Concepts

This page defines the terms used throughout Nanosync’s documentation. Read it once and the rest of the docs will make immediate sense.

Pipeline

A pipeline is the end-to-end replication job. It pairs one source with one or more sinks, specifies which tables to replicate, and manages the full lifecycle: snapshot → CDC → checkpoint → resume.

Each pipeline is independent. You can run many pipelines against the same source database simultaneously — each gets its own replication slot and tracks its own position.

pipelines:
  - name: orders-to-bigquery   # unique name
    replication_type: cdc_backfill  # snapshot then stream
    source:
      connection: prod-postgres
      tables: [public.orders]
    sink:
      connection: prod-bigquery

For fan-out to multiple destinations, use sinks (plural) instead of sink:

pipelines:
  - name: orders-fan-out
    source:
      connection: prod-postgres
      tables: [public.orders]
    sinks:
      - connection: prod-bigquery
      - connection: prod-kafka

Connection

A connection is a named, reusable set of credentials and endpoint configuration for a source database or sink. Connections are defined once and referenced by name across multiple pipelines.

connections:
  - name: prod-postgres       # referenced in pipelines
    type: postgres
    dsn: "postgres://..."

Separating connections from pipelines means you change credentials in one place without touching pipeline definitions.

Source

A source is the database being replicated from. Nanosync reads changes from the source using the database’s native change stream — no polling, no triggers, no additional tables.

Currently available sources: PostgreSQL, SQL Server.

Sink

A sink is the destination where changes land. Nanosync writes to sinks using their native bulk-write APIs for maximum throughput.

Currently available sinks: BigQuery, Kafka, Local filesystem, AlloyDB, Cloud SQL, PostgreSQL, stdout.

CDC — Change Data Capture

CDC is the mechanism for capturing individual row-level changes (INSERT, UPDATE, DELETE) from a database as they happen, without polling or reading the full table.

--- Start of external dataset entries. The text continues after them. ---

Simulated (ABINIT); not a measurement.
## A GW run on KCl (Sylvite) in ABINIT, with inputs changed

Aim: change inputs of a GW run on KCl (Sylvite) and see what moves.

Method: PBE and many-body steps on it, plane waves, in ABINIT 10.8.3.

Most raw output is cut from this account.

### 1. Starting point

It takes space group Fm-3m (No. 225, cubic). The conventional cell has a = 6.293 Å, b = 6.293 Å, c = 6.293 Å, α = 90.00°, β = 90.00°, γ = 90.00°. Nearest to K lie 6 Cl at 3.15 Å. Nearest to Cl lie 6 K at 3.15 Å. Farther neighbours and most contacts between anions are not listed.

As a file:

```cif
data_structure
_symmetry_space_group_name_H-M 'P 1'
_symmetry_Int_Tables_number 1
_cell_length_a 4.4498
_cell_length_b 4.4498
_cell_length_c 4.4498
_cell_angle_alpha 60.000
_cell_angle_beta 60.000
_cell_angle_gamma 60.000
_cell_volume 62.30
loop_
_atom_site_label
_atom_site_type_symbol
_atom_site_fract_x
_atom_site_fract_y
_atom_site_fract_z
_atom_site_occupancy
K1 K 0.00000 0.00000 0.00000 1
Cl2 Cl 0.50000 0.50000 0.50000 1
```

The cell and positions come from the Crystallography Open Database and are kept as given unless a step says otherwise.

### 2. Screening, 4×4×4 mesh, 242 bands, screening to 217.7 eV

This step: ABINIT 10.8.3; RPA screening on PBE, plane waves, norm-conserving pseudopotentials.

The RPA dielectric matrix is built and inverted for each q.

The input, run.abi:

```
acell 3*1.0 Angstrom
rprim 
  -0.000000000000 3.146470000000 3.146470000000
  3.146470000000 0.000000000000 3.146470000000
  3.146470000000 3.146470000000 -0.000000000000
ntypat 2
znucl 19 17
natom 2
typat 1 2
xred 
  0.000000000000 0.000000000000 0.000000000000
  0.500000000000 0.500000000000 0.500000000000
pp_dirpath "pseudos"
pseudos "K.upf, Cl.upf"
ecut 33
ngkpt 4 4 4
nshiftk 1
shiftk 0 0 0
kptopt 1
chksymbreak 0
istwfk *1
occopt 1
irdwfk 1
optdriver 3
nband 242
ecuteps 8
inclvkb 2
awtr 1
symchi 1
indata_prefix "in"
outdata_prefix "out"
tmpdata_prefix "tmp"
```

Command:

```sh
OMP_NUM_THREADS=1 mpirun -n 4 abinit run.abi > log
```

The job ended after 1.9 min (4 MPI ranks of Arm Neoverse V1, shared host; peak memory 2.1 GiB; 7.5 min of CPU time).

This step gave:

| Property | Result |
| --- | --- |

Each database exposes CDC differently:

PostgreSQL — logical replication via the pgoutput plugin, reading the Write-Ahead Log (WAL)
SQL Server — CDC change tables (polling LSN watermarks) or direct transaction log reads (tlog mode)
MySQL (coming soon) — binary log streaming in GTID mode
MongoDB (coming soon) — Change Streams

CDC is the low-latency path. After the initial snapshot completes, all replication happens through CDC.

Snapshot

A snapshot is the initial full-table backfill that runs the first time a pipeline starts. Nanosync reads every row from each configured table and writes it to the sink before switching to CDC.

Snapshots are:

Consistent — reads happen inside a transaction or at a fixed WAL position
Resumable — if interrupted, the snapshot resumes from where it stopped
Parallel — multiple goroutines read different table partitions simultaneously

After the snapshot completes, the pipeline transitions to streaming CDC and never needs to do a full re-read unless the checkpoint is lost.

Checkpoint

A checkpoint is the persisted position marker that tells Nanosync exactly where it left off in the source’s change stream. After each batch is committed to the sink, the checkpoint is written to the embedded state store.

On restart, the pipeline reads the last checkpoint and resumes from that exact position — no duplicates, no data loss, no manual recovery.

Source	Checkpoint identifier
PostgreSQL	LSN (Log Sequence Number)
SQL Server CDC	LSN watermark
SQL Server tlog	Transaction log LSN
MySQL	Binlog position or GTID set
MongoDB	Change Stream resume token

WAL — Write-Ahead Log

The WAL is PostgreSQL’s append-only change log. Every committed transaction is written to the WAL before it’s applied to the data files. Nanosync reads the WAL via a replication slot using the pgoutput logical decoding plugin.

The WAL is PostgreSQL-specific terminology. SQL Server has the transaction log, MySQL has the binlog — all serve the same purpose.

Replication Slot

A replication slot is a PostgreSQL construct that tracks how far a consumer (Nanosync) has read the WAL. The slot prevents PostgreSQL from discarding WAL segments that Nanosync hasn’t consumed yet.

Replication slots retain WAL on disk until acknowledged. If Nanosync is stopped for a long time, WAL can accumulate and fill the disk. Monitor pg_replication_slots.wal_status in production.

Nanosync creates one slot per pipeline automatically (nanosync_slot_<pipeline-name>).

AdaptiveBuffer

The AdaptiveBuffer is Nanosync’s internal micro-batching layer between the CDC decoder and the sink writer. It accumulates Arrow records and flushes when any of these conditions fire:

Size gate — 1,000 events accumulated
Age gate — 100 ms since the last flush
Idle gate — source has gone quiet (no new events)

Arrow records

All events inside Nanosync flow as Apache Arrow columnar records. Arrow is a language-agnostic, zero-copy in-memory format. Using Arrow end-to-end means no JSON marshaling on the hot path and no row-by-row deserialization.

State store

The state store is an embedded SQLite database co-located with the Nanosync binary. It persists checkpoints, schema history, pipeline config, and run history. No external database is required.